Statistics utilities¶

This module contains helpers for various statistical calculations.

Analytic KL-divergence calculations¶

`calculate_univariate_gaussian_kl`(…)	Calculate the (asymmetric) KL-divergence between the univariate Gaussian distributions \(p\) and \(q\)
`calculate_symmetric_kl_divergence`(p, q, …)	Calculates the symmetric KL-divergence between distributions p and q
`symmetric_entropy`(p, q)	Calculate the symmetric `scipy.stats.entropy()`.
`symmetric_gaussian_kl`(p, q)	Calculate the symmetric `pyllars.stats_utils.calculate_univariate_gaussian_kl()`.
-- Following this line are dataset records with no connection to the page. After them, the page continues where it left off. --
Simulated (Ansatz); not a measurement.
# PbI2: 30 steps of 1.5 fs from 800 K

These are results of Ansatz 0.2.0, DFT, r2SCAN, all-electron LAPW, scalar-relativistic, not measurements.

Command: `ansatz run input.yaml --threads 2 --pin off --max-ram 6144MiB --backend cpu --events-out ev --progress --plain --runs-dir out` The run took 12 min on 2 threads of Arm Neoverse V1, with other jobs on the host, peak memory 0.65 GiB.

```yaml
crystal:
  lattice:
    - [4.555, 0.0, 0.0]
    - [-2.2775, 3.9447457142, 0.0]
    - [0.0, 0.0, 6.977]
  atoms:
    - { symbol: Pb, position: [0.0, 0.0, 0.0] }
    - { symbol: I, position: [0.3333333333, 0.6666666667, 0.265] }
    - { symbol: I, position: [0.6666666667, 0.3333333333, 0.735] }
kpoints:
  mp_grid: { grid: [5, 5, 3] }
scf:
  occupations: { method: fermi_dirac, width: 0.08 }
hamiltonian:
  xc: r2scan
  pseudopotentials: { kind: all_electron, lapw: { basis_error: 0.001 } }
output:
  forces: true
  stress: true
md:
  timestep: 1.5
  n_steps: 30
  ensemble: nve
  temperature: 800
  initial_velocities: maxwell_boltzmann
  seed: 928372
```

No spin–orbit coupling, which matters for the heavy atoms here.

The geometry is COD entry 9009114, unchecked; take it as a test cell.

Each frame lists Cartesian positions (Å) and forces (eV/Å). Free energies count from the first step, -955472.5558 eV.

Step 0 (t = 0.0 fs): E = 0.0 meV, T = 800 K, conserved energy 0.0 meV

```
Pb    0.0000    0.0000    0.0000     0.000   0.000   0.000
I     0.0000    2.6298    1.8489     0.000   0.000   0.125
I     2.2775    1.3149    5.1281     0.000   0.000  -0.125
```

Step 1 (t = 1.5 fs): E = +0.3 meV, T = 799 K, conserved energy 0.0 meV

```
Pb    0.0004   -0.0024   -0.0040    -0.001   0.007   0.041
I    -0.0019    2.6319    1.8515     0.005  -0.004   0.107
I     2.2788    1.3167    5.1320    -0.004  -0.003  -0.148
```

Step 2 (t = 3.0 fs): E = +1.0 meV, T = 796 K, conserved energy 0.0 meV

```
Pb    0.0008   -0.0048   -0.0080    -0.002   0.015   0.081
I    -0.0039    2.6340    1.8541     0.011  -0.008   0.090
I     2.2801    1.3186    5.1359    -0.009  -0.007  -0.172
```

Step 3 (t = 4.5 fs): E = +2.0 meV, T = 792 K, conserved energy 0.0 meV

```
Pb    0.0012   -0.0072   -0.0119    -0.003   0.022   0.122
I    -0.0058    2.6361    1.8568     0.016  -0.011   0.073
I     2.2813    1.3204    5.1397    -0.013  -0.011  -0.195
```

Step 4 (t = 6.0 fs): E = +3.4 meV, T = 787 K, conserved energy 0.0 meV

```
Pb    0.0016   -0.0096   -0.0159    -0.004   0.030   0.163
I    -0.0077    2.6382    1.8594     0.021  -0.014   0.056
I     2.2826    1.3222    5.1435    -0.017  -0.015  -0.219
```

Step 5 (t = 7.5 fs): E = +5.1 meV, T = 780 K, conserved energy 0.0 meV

Sufficient statistics and parameter estimation¶

`get_population_statistics`(…)	Calculate the population size, mean and variance based on subpopulation statistics
`get_categorical_mle_estimates`(observations, …)	Calculate the MLE estimates for the categorical observations
`fit_with_least_squares`(x, y, w[, order])	Fit a polynomial relationship between x and y.

Bayesian hypothesis testing¶

`bayesian_proportion_test`(x, int], n, int], …)	Perform a Bayesian test to identify significantly different proportions.
`bayesian_means_test`(x1, x2, …)	Perform a Bayesian test to identify significantly different means.

Distribution sampling¶

`normal_inverse_chi_square`(m, k, r, s[, size])	Sample from a normal-inverse-chi-square distribution with parameters m, k, r, s.
`sample_dirichlet_multinomial`(…)	Sample from a Dirichlet-multinomial distribution
`sample_beta_binomial`(alpha, beta, n_samples, …)	Sample from a beta-binomial distribution
`sample_gamma_poisson`(mean, var, size, …)	Sample from a gamma-Poisson distribution

Definitions¶

This module contains helpers for various statistical calculations.

pyllars.stats_utils.bayesian_means_test(x1: numpy.ndarray, x2: numpy.ndarray, use_jeffreys_prior: bool = True, prior1: Optional[Tuple[float, float, float, float]] = None, prior2: Optional[Tuple[float, float, float, float]] = None, num_samples: int = 1000, seed: int = 8675309) → Tuple[float, float, float][source]¶

Perform a Bayesian test to identify significantly different means.

The test is based on a Gaussian conjugate model. (The normal-inverse-chi-square distribution is the prior.) It uses Monte Carlo simulation to estimate the posterior of the difference between the means of the populations, under the (probably dubious) assumption that the observations are Gaussian distributed. It also estimates the likelihood that \(\mu_1 > \mu_2\), where :math`mu_i` is the mean of each sample.

Parameters:

x{1,2} (numpy.ndarray) – The observations of each sample
use_jeffreys_prior (bool) –
Whether to use the Jeffreys prior. For more details, see:

Murphy, K. Conjugate Bayesian analysis of the Gaussian distribution. Technical report, 2007.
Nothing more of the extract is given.